CHARLOTTE, North Carolina (Reuters) - Bank stocks including Bank of America Corp and Wells Fargo & Co fell on Wednesday as weak economic data pushed bond yields lower, potentially crimping industry income.
Beyond lower yields, Wednesday’s weaker-than-expected reports regarding the housing and jobs sectors signal that the U.S. economic recovery is slowing, analysts said.
“It’s going to be a tougher environment for banks,” said Jason Ware, an equity analyst with Salt Lake City-based Albion Financial, which manages $650 million in client assets.
“The question is whether this is a 3- to 6-month economic slowdown, or something more protracted.”
BofA shares declined 3.5 percent to $11.33 in afternoon trading, and Wells Fargo’s share price decreased 3.9 percent to $27.26.

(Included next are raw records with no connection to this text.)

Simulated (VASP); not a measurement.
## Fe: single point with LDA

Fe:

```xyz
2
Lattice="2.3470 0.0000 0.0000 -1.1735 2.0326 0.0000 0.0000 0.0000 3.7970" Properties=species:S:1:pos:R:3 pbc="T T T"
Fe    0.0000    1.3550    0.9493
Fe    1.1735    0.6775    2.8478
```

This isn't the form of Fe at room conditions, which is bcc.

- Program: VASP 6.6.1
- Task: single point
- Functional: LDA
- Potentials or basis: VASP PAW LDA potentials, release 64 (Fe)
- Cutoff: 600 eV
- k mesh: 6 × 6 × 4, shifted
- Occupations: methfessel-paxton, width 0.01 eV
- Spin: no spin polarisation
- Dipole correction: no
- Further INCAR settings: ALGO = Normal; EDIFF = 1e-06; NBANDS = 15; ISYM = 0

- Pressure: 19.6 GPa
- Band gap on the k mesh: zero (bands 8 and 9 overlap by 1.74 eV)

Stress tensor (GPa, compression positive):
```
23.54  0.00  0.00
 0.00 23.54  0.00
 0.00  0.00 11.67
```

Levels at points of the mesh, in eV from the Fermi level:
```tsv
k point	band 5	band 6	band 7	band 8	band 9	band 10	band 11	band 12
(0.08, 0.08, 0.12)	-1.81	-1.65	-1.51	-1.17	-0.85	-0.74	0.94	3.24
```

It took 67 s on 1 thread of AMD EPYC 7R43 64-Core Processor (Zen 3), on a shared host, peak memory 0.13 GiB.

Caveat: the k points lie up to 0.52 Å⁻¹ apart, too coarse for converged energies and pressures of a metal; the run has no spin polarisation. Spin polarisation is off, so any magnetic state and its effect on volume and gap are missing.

The KBW Bank Index declined 3.1 percent.
Stocks broadly fell after a report from payroll processing company ADP showed that private employers added just 38,000 jobs in May, far less than expected.
Later on Wednesday, the Institute for Supply Management (ISM) said its index of national factory activity fell to 53.5 in May, its lowest level since September 2009.
Along with the stock sell off, the yield on benchmark 10-year U.S. Treasury dipped below 3 percent to its lowest level since early December.
A sustained drop in Treasury rates could further pinch bank profitability, by reducing the income banks receive on loans they make, analysts said.
Banks’ net interest margins had been stabilizing in recent quarters after declining following the height of the financial crisis.
“Everyone wants to keep betting on revenue growth, and its just not there yet,” said Marty Mosby, a bank analyst with Guggenheim Securities.